Marcy: Lord help you if you ever ate that sandwich.
How did the history of the area figure in the formulation of Smoked Porter?
Geoff: Most of the breweries at the turn of the century were brewing and malting companies. I’m sure they were forced to be innovative. You’re at the end of the supply chain here in Alaska, you’ve got a booming work force—the miners are working six days a week, 10 hours a day. These same malt houses were invariably making some of the more powerful beers—porters and stouts. One particular brewery really talked about their porters.
In the early 1800s, on the East Coast porters were very popular. The blond beers from Europe started dominating the East Coast, but the West Coast was behind. So in 1900 there were lot of dark beers being made in Alaska.

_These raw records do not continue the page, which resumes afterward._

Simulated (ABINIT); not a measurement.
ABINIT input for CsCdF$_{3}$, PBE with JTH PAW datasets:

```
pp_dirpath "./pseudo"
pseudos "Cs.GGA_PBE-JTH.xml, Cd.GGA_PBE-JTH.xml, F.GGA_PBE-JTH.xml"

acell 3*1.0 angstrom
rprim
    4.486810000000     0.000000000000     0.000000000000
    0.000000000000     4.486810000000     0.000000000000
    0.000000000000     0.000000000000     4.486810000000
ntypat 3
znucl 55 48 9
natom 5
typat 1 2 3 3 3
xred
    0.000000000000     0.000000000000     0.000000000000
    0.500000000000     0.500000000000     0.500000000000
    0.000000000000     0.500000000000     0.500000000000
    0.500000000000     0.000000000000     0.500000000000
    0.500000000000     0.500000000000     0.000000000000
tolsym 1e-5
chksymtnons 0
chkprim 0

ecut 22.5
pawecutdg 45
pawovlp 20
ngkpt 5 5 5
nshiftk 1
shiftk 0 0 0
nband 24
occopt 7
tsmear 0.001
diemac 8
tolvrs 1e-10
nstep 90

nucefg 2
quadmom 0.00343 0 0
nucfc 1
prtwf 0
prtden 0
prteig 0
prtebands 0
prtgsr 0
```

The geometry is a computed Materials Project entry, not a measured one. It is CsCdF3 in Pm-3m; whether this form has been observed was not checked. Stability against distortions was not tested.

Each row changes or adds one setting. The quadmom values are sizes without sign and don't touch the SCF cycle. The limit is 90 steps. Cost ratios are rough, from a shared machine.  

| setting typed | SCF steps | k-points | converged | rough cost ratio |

Here we are: we’re in Alaska, there are dark beers, there are malting facilities, and the only hard wood around here is alder. This was a frontier town; everybody was using wood for cooking and for heat. If you walked down the streets of Juneau in 1907, what you smelled was smoke. In a town where smoke is everywhere, it’s probably in the beer. It wasn’t out of place.
So there’s no particular connection to Bamberg, which we associate with the remaining smoked beers. This is something you arrived at through a different route.
Geoff: Right. Across the street a friend of ours had a fish-smoking operation. We’d get together routinely on a Friday afternoon. He’d bring over some of the products he had, we’d have our beer, and we’d commiserate.
There was a point when we thought, boy, it would be great to make a beer touching on the history of Alaska and the fact that to get these dark roasted malts, the old maltsters were having to really crank up the heat, invariably resulting in some smoke. And here we are finding smoke is a perfectly legitimate flavor in both beer and this fish.
It was an interesting investigation: he knew smoke, and we knew beer and malt, so we collaborated in making part of our grain bill that would impart smoke character.
With smoke, there’s a real balance if it is to appeal. Cross that line, and it becomes objectionable. Too much of a good thing is a bad thing. But in subtle uses, it adds a dimension that is very, very enjoyable.
Back 200-300 years ago, everything was filled with smoke. When smoke was referred to, it was almost always in a negative way because there was no such thing as a smokeless environment: if you had heat, you had smoke. So there was never any reference to smoke in a positive way. If there wasn’t any reference to smoke, it wasn’t because the smoke wasn’t there; it was just at a level that was acceptable.
Does the recipe change substantially from year to year or are the differences purely the influence of time?
Geoff: I would say 90-plus percent is purely the impact of time. Obviously, we are brewing the Smoked Porter just one time for that year, so there are probably some nuances that change, but we really strive to make the same beer every single time.
Of course you have hop crops that are a little different, malts that are a little different—the typical beer variants. And even though we have a computer-controlled smokehouse, you still have humidity differences in a year. But I would say that the changes you taste truly are time’s effect on the beer.